And people wonder why dependable hitmakers are no longer showing up.

In another perspective-making example, consider Aerosmith. These days everyone knows who they are, but when they began their musical careers, their first single failed to chart. Instead of being dropped, the band toured live for a few months and kept on the label's roster. The song was released again, whereupon it became a hit.

The song in question? The ballad "Dream On". Interesting that a staple of classic rock radio tanked its first time around.

The music industry has caused its own troubles by turning the entire music scene into a production line; make the hit, that's all that counts. Artistic merit and maturity has gone by the wayside, and labels no longer nurture artists who just need a little seasoning. (Another interesting note: Bruce Springsteen took three albums to attain anything like the mega-fame he possesses now.) The industry also doesn't want to take a chance on anything that doesn't sell well, no matter how interesting or potentially influencing it might be. The prog-metal group Queensryche is a good example; their album sales hardly cracked the million-mark until late in their career, but their album Operation: Mindcrime is cited as an important influence by many current bands. In today's music industry, they simply wouldn't have been given a chance.
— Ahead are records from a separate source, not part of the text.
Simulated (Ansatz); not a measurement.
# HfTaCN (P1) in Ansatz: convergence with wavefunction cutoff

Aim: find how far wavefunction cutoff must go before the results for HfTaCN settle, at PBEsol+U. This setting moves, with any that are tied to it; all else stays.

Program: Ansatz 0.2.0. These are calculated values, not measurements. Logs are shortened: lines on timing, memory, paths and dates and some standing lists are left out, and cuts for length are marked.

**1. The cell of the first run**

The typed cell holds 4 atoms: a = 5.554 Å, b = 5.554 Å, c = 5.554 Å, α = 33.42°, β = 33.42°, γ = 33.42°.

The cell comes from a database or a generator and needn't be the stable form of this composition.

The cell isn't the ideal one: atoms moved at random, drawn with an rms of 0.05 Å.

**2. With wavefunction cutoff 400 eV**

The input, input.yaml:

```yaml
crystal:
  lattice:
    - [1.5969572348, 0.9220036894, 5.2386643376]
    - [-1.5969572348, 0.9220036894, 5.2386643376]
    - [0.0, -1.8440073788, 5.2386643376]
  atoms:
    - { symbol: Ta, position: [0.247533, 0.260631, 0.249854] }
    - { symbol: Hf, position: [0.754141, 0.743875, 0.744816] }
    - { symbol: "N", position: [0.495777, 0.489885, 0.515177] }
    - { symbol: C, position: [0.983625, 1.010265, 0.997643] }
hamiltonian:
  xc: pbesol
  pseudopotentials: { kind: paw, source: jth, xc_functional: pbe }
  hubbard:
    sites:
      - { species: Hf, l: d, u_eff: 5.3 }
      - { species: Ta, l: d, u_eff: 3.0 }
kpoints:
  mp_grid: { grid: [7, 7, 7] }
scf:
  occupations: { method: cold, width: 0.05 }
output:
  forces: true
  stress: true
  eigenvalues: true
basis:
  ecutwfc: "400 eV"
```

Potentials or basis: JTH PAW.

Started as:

What's the solution? I'm not really sure. We can't take music off the internet, we can't make the record labels sign bands that don't sell many albums but make damn good music. But I wanted to call attention to the seriousness of the situation before rock-n-roll simply collapses under its own bloated weight. Don't laugh, without some kind of change, it'll happen in our lifetime.

And a world without meaningful music is not a world I want to live in.

1 comment:

  1. The Internet is doing this to everything. Videogames, movies, music, newspapers, etc (videogames and movies aren't in trouble yet, but just wait). Part of me is sad to watch everyone and their grandma think they can do what the professionals do. Mostly, though, I'm happy. I feel like we have been empowered, and that the elitists at the top of the corporate ladder don't have a stranglehold on media exposure. Yes, professionals are now trying to distinguish themselves from a sea of amateurs, but I think that it's for the better, especially in the current music industry. It's now turned into "survival of the fittest", in a much more real sense. If you don't really have something special, or are really skilled, then you won't stand out. Besides that, the musical groups that are becoming popular or recognized in the main stream media nowadays are pathetic Barbie and Ken human candy that achieve their fame through sexual appeal and cross promotional advertising. If the musician in question has also starred in a movie, or has their own TV show, then they're not really a musician. Chances are, to them, music is just one more tool to boost their fame and expand their commercial value.

    Back to what I was originally saying, though, I think that the challenges that the Internet is posing on the music/entertainment industries is for the best in the long run. With any luck, the harder it becomes to distinguish oneself, the better results we'll get when someone does. If you take the rich producers out of the business, then all you have left to rate someone by is their music.